By Al Carlos Hernandez on November 28, 2011
HOLLYWOOD (Herald de Paris) — Neal Smith is a Rock and Roll Hall of Fame drummer and the co-founder for the rock group Alice Cooper from 1967 to 1974. http://www.nealsmithrocks.com
He performed on the group’s early albums Pretties For You and Easy Action, the breakout album Love It to Death and the subsequent successful albums Killer, School’s Out, and Billion Dollar Babies. His last album with Alice Cooper was Muscle of Love. When asked by Herald De Paris, “How did you meet Alice Cooper?” Neal Smith replied, “I never met Alice Cooper, but Glen Buxton, Dennis Dunaway, Michael Bruce, Vincent Furnier and I created Alice Cooper.”
Smith graduated from Camelback High School in Phoenix, Arizona while the rest of his band mates graduated from Cortez High School. Smith talks about his high school in the song “Alma Mater” sung by Alice Cooper. Neal Smith’s drum part on the title track (the number-one-album in the US and UK) Billion Dollar Babies, is considered one of the most original and dynamic drum pieces amongst musicians during that era.
Billion Dollar Babies was also the name of the band founded by former Alice Cooper group musicians Michael Bruce, Dennis Dunaway and Neal Smith, along with Bob Dolin and Mike Marconi after Alice Cooper split the band in 1974.
Smith has been selling real estate in New England since the early 1980’s. He is still an active musician and has performed with Alice Cooper during a show in 1998. In 1999, he released his first solo album, Platinum God, recorded in 1975. He is also currently the drummer/percussionist and songwriter for Bouchard, Dunaway & Smith (BDS), composed of Smith, former Blue Öyster Cult bassist, Joe Bouchard, and original Alice Cooper bassist,Dennis Dunaway. The band has co-written songs with Ian Hunter. BDS has released two albums: 2001’s Back From Hell and 2003’s BDS Live In Paris. Smith has also released two albums under the group name Cinematik, with guitarist Robert Mitchell and bassist Peter Catucci, produced by Rob Fraboni. Cinematik has a loose, jam-laden world-beat sound, as opposed to BDS’s more classic-rock sound.
Smith has also recorded with Buck Dharma of Blue Öyster Cult (Flat Out, 1982), Plasmatics(Beyond The Valley of 1984, 1984), and Deadringer (Electrocuxion of the Heart, 1989). Neal played on Bruce Cameron’s CD Midnight Daydream along with an all-star cast consisting ofJack Bruce, Buddy Miles, Billy Cox, Mitch Mitchell, Harvey Dalton Arnold and Ken Hensley.

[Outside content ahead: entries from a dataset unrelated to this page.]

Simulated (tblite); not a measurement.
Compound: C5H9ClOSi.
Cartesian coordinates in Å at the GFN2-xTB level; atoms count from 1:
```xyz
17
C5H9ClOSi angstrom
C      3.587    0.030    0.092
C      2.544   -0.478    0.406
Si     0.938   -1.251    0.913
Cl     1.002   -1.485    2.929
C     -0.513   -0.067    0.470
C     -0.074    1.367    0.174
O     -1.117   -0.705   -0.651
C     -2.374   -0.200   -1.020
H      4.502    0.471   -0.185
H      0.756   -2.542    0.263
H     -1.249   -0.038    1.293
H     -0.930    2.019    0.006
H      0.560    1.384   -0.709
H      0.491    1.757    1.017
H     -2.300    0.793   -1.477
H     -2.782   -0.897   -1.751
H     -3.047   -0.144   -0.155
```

Neal Smith also has an industrial rock project Killsmith. Killsmith’s sophomore release is underway and this makes Smith the first member of the original Alice Cooper Group to have a project of original material released after the group’s induction to the Rock ‘n’ Roll Hall of Fame.
Neal Smith plays on three songs on Alice Cooper’s 2011 album Welcome 2 My Nightmare.
Back in July 2010, when talking about the newly retitled album, Welcome 2 My Nightmare, Alice said (in a Radio Metal interview): “We’ll put some of the original people on it and add some new people. I’m very happy with working with Bob (Ezrin) again.” Names mentioned so far are Slash, Neal Smith, Dennis Dunaway, Steven Hunter and Dick Wagner. Dunaway and Smith have already written two songs.
Herald de Paris Deputy Managing Editor, Dr. Al Carlos Hernandez, was honored to converse with the master metal drummer:
AC: Do you have an exact memory of when you decided to become a drummer?
Neal: Yes, when I was in elementary school I sucked on the trombone and I hated it. I started banging on pots and pans with wooden spoons on my kitchen floor and I was hooked. I borrowed a snare drum from my cousin and took two years to learn to play it.
AC: What kind of early musical influences did you have?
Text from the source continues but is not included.